Vega’s NCU: Packed Math, Higher IPC, & Higher Clocks

As always, I want to start at the heart of the matter: the shader core. In some respects AMD has not significantly altered their shader core since the launch of the very first GCN parts 5 years ago. Various iterations of GCN have added new instructions and features, but the shader core has remained largely constant, and IPC within the shader core itself hasn’t changed too much. Even Polaris (GCN 4) followed this trend, sharing its whole ISA with GCN 1.2.

With Vega, this is changing. By just how much remains to be seen, but it is clear that even with what we see today, AMD is already undertaking the biggest change to their shader core since the launch of GCN.

Meet the NCU, Vega’s next-generation compute unit. As we already learned from the PlayStation 4 Pro launch and last month’s Radeon Instinct announcement, AMD has been working on adding support for packed math formats for future architectures, and this is coming to fruition in Vega.

With their latest architecture, AMD is now able to handle a pair of FP16 operations inside a single FP32 ALU. This is similar to what NVIDIA has done with their high-end Pascal GP100 GPU (and Tegra X1 SoC), which allows for potentially massive improvements in FP16 throughput. If a pair of instructions are compatible – and by compatible, vendors usually mean instruction-type identical – then those instructions can be packed together on a single FP32 ALU, increasing the number of lower-precision operations that can be performed in a single clock cycle. This is an extension of AMD’s FP16 support in GCN 1.2 & GCN 4, where the company supported FP16 data types for the memory/register space savings, but FP16 operations themselves were processed no faster than FP32 operations.

And while previous announcements may have spoiled that AMD offers support for packed FP16 formats, what we haven’t known for today is that they will also support a high-speed path (analogous to packed FP16) for 8-bit integer operations. INT8 is a data format that has proven especially useful for neural network inference – the actual execution of trained neural networks – and is a major part of what has made NVIDIA’s most recent generation of Pascal GPUs so potent at inferencing. By running dot products and certain other INT8 operations along this path, INT8 performance can be greatly improved.

Though before we get too far – and this is a longer discussion to have closer to Vega’s launch – it’s always important to note when and where these faster operations can be used in consumer workloads, as the odds are most of you reading this are thinking gaming. While FP16 operations can be used for games (and in fact are in the mobile space), in the PC space they are virtually never used. When PC GPUs made the jump to unified shaders in 2006/2007, the decision was made to do everything at FP32 since that’s what vertex shaders typically required to begin with, and it’s only recently that anyone has bothered to look back. So while there is some long-term potential here for Vega’s fast FP16 math to become relevant for gaming, at the moment it wouldn’t do anything. Vega will almost certainly live and die in the gaming space based on its FP32 performance.

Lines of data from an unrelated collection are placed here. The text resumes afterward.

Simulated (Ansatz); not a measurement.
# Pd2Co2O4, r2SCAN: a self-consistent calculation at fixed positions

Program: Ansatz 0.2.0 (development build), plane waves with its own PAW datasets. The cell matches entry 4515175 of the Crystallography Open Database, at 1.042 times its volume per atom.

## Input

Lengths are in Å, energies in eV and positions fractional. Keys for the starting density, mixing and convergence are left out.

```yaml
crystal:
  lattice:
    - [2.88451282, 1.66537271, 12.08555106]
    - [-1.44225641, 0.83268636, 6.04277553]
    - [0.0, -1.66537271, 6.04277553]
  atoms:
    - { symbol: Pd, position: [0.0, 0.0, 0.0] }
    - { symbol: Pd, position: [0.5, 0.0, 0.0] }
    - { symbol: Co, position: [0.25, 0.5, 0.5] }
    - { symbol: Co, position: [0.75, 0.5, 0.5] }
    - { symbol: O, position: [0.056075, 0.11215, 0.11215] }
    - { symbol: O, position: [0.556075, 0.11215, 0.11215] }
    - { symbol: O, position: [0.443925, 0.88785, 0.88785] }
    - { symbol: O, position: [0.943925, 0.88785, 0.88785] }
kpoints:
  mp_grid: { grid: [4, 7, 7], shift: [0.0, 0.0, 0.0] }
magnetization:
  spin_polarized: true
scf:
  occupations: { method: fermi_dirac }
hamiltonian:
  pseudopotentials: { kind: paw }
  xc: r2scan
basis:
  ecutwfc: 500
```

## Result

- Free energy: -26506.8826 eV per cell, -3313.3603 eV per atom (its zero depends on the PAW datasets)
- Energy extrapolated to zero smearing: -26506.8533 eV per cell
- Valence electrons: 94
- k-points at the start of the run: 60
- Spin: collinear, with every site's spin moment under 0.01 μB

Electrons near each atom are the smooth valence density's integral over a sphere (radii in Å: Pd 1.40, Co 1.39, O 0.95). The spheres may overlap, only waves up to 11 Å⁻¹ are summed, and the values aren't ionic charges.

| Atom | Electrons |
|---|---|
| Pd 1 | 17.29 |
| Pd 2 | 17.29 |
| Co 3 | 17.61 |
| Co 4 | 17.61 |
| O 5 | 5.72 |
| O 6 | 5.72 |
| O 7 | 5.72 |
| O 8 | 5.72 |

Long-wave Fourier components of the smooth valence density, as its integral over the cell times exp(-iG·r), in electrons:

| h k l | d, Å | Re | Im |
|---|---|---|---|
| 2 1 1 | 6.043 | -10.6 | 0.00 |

Moving on, the second thing we can infer from AMD’s slide is that a CU on Vega is still composed of 64 ALUs, as 128 FP32 ops/clock is the same rate as a classic GCN CU. Nothing here is said about how the Vega NCU is organized – if it’s still four 16-wide vector SIMDs – but we can at least reason out that the total size hasn’t changed.

Finally, along with outlining their new packed math formats, AMD is also confirming, at a high level, that the Vega NCU is optimized for both higher clockspeeds and a higher IPC. It goes without saying that both of these are very important to overall GPU performance, and it’s an area where, very broadly speaking, AMD hasn’t compared to NVIDIA too favorably. The devil is in the details, of course, but a higher clockspeed alone would go a long way towards improving AMD’s performance. And as AMD’s IPC has been relatively stagnant for some time here, improving it would help AMD put their relatively sizable lead in total ALUs to good use. AMD has always had a good deal more ALUs than a comparable NVIDIA chip, but getting those ALUs to all do useful work outside of corner cases has always been difficult.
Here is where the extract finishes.